Hearings To Be Held This Week On Two Bills Sponsored By A Frederick County Delegate

One would set up a 311 phone system.

Delegate Ken Kerr

Annapolis, Md (KM) Two bills sponsored by Frederick County Delegate Ken Kerr will be undergoing public hearings  this week. Kerr says one piece of legislation will set up a 311 system. “We have 211 which for mental health; 411 which directory assistance; and everyone knows about 911 which is emergency, fire police and rescue. But this is 311; this is for non-emergency,”: he says.

Kerr says 37-percent of all calls going to the 911 center are not emergencies, but answers questions about where to obtain public services such as road repairs or trash collection. “What it’s  designed to do is give all people in Maryland,  whether you’re a resident or a traveler coming g through the state or staying on a vacation, how you can access public services,” he says.

If it’s enacted, Kerr says Maryland would be first to have such a system. .

But Delegate Kerr says this bill  comes with a fiscal note. “It’s $2.5 million to set, then $11-million to get going and then about $8-million a year to maintain,’ he says. “So until we can get the Governor’s support that he will put in his budget or we find some other form of federal funding. And we’ve been working with Congressman {David} Trone–just spoke with his office today {Monday}–to see if we can get funding for that.”

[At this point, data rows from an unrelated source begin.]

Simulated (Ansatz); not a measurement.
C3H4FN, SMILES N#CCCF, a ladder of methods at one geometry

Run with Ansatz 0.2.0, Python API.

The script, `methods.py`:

That bill will be heard before the House Health and Government Operations Committee

Kerr says another bill he’s sponsoring, which  will be heard before the House Environment and Transportation Committee,   would allow civilians who are properly trained and certified to interpret speed camera footage. . Currently, that task is done by police officers. “With the police departments being understaffed, that is not a real efficient use of police resources,”: he says. “So this bill just says that a properly trained and certified civilian can interpret the video footage and determine if a citation is appropriate for a speed camera violation,”: he says.

Kerr says this bill will not expand speed cameras. “Speed monitoring system, I think people sometimes look at that as a slippery slope that they think it’s going to be an expansion of speed cameras,” he said. “My bill expressly is not an expansion. It’s just a redefining of who can interpret the video footage.”

Speed cameras are only used in school zones and highway work zones.